Like nearly every American not named Steve Bannon, I am relieved that Emmanuel Macron did better than Marine Le Pen in the first round of France’s presidential election and, as I write, is expected to win the second. That prospect has gone some way in relieving my astonishment over identity politics à la française. If America’s identity politics in November seemed to boil down to white resentment and an apparent nostalgia for coal mines, Le Pen’s campaign to make France great again has been similarly peculiar.
During the 1960s, when I lived in France for a year, French identity was not an issue. I never had any trouble knowing who was French and who was not. I was not. But I tried. I learned how to pee in one of those holes in the ground that passed as a toilet. I was happy to let shopkeepers archly tutor my vocabulary and grammar (my Chicago-shaped accent was clearly beyond redemption). The bakery, the milk store, the butcher, the charcuterie, and the blanchisserie were veritable Berlitz classes. I learned to greet with appropriate deference and politesse their proprietors as well as my neighbors and the man who ran water down the curb and swept it twice a day. He, of course, was Arab—i.e., not French. Like me. Identity was never in doubt.
So I was surprised to find Roger Cohen of the New York Times reporting that the French were now in a veritable stew (probably boeuf bourguignon), suffering “from cultural and civilizational insecurity.” The villains: immigrants; open borders; the euro; and the EU’s heavy-handed regulations. At the heart of these complaints are the charming French villages “stripped of life,” as one of Cohen’s interlocutors puts it. “Small stores had been replaced by huge ‘hypermarkets’ on the outskirts of town. Human contact was almost forgotten. ‘In the shopping malls the cashiers are lined up like cattle for the slaughter,’ he said. Old people without cars were treated like human refuse.”
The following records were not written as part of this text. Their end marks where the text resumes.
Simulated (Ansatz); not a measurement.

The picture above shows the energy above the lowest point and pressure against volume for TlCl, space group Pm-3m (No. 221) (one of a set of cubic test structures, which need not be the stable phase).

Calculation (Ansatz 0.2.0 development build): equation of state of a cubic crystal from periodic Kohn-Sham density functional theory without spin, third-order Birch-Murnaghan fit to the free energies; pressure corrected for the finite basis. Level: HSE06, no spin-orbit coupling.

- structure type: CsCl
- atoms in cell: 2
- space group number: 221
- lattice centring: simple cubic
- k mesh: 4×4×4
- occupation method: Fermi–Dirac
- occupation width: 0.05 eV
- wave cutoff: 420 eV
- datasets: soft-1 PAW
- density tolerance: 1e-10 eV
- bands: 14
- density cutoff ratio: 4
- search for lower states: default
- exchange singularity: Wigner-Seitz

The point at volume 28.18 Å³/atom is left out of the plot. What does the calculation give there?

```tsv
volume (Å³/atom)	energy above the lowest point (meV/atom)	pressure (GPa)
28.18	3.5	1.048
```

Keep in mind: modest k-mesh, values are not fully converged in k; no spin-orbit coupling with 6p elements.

I wondered: Did this sense of loss include nostalgia for those holes in the ground I remember from my limber youth? Had the three-hour lunch and naptime that closed those charming small stores and other machines of commerce gone the way of the “Deux Chevaux,” Citroen’s 2CV—a masterpiece of automotive minimalism and environmental low-impact, lacking only in comfort, speed, and safety? Haven’t laundromats finally replaced the blanchisseries that needed a week to wash and dry (and fold origami-like) the family clothes? With standard-sized refrigerators now a staple of the French kitchen, has weekly, instead of daily, shopping cast a shadow on domestic cuisine? In my time, there were no “hypermarkets” anywhere; small stores dotted the urban landscape no less than the villages.